International Comparisons
- the public debt as a percentage of real GDP in the United States is neither particularly high nor low relative to such debt percentages in other advanced industrial nations.
Interest Charges
- The primary burden of the debt is the annual interest charge accruing on the bonds sold to finance the debt.
- In 2015 interest on the total public debt was $400 billion. Although this amount is sizable in absolute terms, it was only 2.2 percent of GDP for 2015. So, the federal government had to collect taxes equal to 2.2 percent of GDP to service the total public debt.
- This percentage was unchanged from 2000 despite the much higher total public debt because of the low interest rates kept by the Federal Reserve to help end the great recession
False Concerns
Bankruptcy
- refinancing and taxation are why the federal government can’t go bankrupt from the public debt
Refinancing
- As long as the U.S. public debt is viewed by lenders as manageable and sustainable, the public debt is easily refinanced
- As portions of the debt come due on maturing Treasury bills, notes, and bonds each month, the government does not cut expenditures or raise taxes to provide the funds required.
- it refinances the debt by selling new bonds and using the proceeds to pay holders of the maturing bonds.
- new bonds are in strong demand because lenders can obtain a market-determined interest return with no risk of default by the federal government.

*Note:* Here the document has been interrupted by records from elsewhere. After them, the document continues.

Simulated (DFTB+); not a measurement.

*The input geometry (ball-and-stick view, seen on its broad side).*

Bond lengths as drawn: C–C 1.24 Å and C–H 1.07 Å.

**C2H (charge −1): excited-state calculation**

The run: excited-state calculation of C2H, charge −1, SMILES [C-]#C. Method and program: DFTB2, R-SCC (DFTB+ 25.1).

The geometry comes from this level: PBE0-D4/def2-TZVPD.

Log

- refinancing could become an issue with a high enough debt-to-GDP ratio (Greece)
- High and rising ratios in the United States might raise fears that the U.S. government might be unable to pay back loans as they come due.
- with the present U.S. debt-to-GDP ratio and the prospects of long-term economic growth, this is a false concern for the United States.
Taxation
- A tax increase (imposing new taxes or increasing existing tax rates) is a government option for gaining sufficient revenue to pay interest and principal on the public debt.
- Such tax hikes may be politically unpopular and may weaken incentives to work and invest
- private households and corporations cannot tax the public so they can go bankrupt
Burdening Future Generations
- In 2015 public debt per capita was $56,368
- The United States owes a substantial portion of the public debt to itself (US citizens and institutions).
- Although that part of the public debt is a liability to Americans (as taxpayers), it is simultaneously an asset to Americans (as holders of Treasury bills, Treasury notes, Treasury bonds, and U.S. savings bonds).
- To eliminate the American-owned part of the public debt would require a gigantic transfer payment from Americans to Americans.
- Taxpayers would pay higher taxes, and holders of the debt would receive an equal amount for their U.S. government securities.
- Purchasing power in the United States would not change. Only the repayment of the 34 percent of the public debt owned by foreigners would negatively impact U.S. purchasing power.
- The economic cost of the Second World War consisted of the civilian goods society had to forgo in shifting scarce resources to war goods production (recall production possibilities analysis). the decision to finance military purchases through the sale of government bonds did not shift the economic burden of the war to future generations.
- The next generation inherited the debt from the war but also an equal amount of government bonds that would pay them cash in future years. It also inherited the enormous benefits from the victory.
Substantive Issues (valid concerns for public debt)
Income Distribution
- The distribution of ownership of government securities is highly uneven.
- In general, the ownership of the public debt is concentrated among wealthier groups, who own a large percentage of all stocks and bonds.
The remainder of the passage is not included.